The main character, Frenchie, takes us through the story, and his background is what launches us into everything. In such a short book (only 231 pages), Dimaline shares so many different characters’ stories and all of them just pack such a punch in a few pages. Miigs’ and Wab’s stories in particular just broke my heart.

I honestly couldn’t believe how such simplistic writing made me feel so much.

For the first 40 pages my expectations were really low. The characters seemed flat and the writing seemed flat. It also sounded like it was going to require a lot of willpower to suspend my disbelief, until it occurred to me that even though this exact scenario would probably never play out (losing the ability to dream and only one race of people retaining it), it is totally plausible that if there was something the rest of the population lost, they could absolutely turn on a race of people that we’ve already put through the ringer.

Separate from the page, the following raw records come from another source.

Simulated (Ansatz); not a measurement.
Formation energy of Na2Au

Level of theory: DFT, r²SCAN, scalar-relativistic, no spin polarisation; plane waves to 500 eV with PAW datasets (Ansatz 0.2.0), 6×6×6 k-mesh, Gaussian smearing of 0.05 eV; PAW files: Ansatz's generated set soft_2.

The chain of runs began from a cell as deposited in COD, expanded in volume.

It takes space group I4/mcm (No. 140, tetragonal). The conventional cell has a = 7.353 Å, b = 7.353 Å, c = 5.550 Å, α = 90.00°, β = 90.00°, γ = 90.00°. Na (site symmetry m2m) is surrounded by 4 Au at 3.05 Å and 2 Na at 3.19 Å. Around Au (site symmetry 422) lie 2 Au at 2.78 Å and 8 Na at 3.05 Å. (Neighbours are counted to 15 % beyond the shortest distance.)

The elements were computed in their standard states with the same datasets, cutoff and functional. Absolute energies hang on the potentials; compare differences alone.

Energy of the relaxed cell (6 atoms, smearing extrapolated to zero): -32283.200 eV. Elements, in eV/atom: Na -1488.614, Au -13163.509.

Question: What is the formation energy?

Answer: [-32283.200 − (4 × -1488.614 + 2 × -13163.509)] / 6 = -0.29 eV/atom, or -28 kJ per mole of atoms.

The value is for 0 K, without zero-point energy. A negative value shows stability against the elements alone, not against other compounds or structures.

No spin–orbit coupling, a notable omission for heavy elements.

Some people will deny that, but I have (much to my shame) listened to conversations with acquaintances of friends and family that make me certain that the entitlement they feel over Indigenous lands could extend further than that if the world to were to go this insane. Unforgivable horrors are part of our history and present, who’s to say this couldn’t happen?

Why I thought this was going to be anything like Never Let Me Go, I can’t remember. They are nothing alike. Both are favourites, but to say this is anything like that is a gross comparison. I would like to retract that now that I’ve actually read this.